Epiwafer foundry and substrate maker IQE plc says that vertical-cavity surface-emitting laser (VCSEL) devices using wafers produced at its Cardiff, UK facility have broken the 40Gb/s barrier at high temperatures, which is reckoned to be a key milestone in the adoption of photonic technologies for a wide range of data communications applications.
Optical communications provide the only reliable means of transferring the large volumes of data at the ultra-high speeds needed in data-centers, says IQE. The computing environments in which the data is transferred generally operate at elevated temperatures, making reliable operation at high temperature an essential element for the deployment of optical components.
A joint paper 'High-Speed Oxide Confined 850-nm VCSELs Operating Error-Free at 40Gb/s up to 85°C' by Chalmers University of Technology and IQE published on 15 April in IEEE Photonics Technology Letters (vol. 25, no. 8, p768, 2013) reports the development of VCSEL devices operating at data rates of up to 47Gb/s at 25°C and 40Gb/s at 85°C.
VCSELs provide the primary light source for short-reach optical communication and currently provide the enabling technology for high-capacity optical interconnect cables in storage area networks such as data-centers and server farms. VCSEL-enabled multimode fibre-optic interconnects optimized for transmission speed at a wavelength of 850nm are also used in high-performance computing systems such as computer clusters and supercomputers.
Current high-speed optical interconnects use VCSEL technology to operate at serial data rates of 10-14Gb/s, with devices expected to perform at 25–28Gb/s under development. Next-generation optical interconnect standards are expected to require data rates in excess of 40Gb/s. Such devices will be required to operate at the high ambient temperatures expected inside datacoms equipment.
The results were achieved at a modulation bandwidth of 27GHz at 25°C and 21GHz at 85°C, which is the highest for any VCSEL, and the data rate is the highest of any VCSEL-based optical link without equalization, it is reckoned. This is also the first 40Gb/s VCSEL operating at elevated temperatures, which is of key importance for practical applications, says IQE.

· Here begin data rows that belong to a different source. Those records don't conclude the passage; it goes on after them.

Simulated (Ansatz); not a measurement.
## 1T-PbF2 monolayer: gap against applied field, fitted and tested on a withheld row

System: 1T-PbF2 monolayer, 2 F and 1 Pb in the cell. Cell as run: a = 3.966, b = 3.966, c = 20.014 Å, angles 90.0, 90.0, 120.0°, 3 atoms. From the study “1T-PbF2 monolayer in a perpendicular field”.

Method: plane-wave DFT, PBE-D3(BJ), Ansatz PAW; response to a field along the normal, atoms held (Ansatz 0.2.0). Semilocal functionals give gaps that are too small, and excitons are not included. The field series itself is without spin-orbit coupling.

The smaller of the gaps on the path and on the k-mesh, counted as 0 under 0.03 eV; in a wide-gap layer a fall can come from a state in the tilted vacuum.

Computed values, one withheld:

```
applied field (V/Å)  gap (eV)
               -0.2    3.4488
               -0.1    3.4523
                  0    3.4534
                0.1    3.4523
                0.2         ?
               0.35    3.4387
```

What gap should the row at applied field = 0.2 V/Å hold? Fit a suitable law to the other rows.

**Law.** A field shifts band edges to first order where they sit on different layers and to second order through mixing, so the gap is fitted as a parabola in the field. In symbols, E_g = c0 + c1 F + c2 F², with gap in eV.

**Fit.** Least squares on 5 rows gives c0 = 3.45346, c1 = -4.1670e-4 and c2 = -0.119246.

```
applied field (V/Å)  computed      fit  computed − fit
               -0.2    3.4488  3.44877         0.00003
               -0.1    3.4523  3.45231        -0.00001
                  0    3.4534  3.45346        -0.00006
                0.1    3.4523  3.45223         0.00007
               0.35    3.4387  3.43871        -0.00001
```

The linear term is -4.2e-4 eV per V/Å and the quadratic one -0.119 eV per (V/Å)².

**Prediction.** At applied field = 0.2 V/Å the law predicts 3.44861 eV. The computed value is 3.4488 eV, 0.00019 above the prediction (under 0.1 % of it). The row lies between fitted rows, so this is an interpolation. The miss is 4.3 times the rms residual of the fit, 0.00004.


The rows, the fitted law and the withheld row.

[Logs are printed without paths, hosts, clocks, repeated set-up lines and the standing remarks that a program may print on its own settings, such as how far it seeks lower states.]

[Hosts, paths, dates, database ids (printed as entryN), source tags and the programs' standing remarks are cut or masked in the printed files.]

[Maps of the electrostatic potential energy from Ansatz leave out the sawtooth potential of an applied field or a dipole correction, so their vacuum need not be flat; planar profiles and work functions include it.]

The firm says that the results also generated commercial interest when they were presented at the Optical Fiber Communication Conference (OFC) in Anaheim, CA, USA in late March.
"Photonics applications are emerging as a key enabling technology and the deployment of devices such as VCSELs is expected to rapidly increase over the coming years as global data usage grows exponentially," says IQE's CEO Dr Drew Nelson. "IQE is pleased to work with notable experts in the field such as Chalmers University of Technology in the development of next-generation products."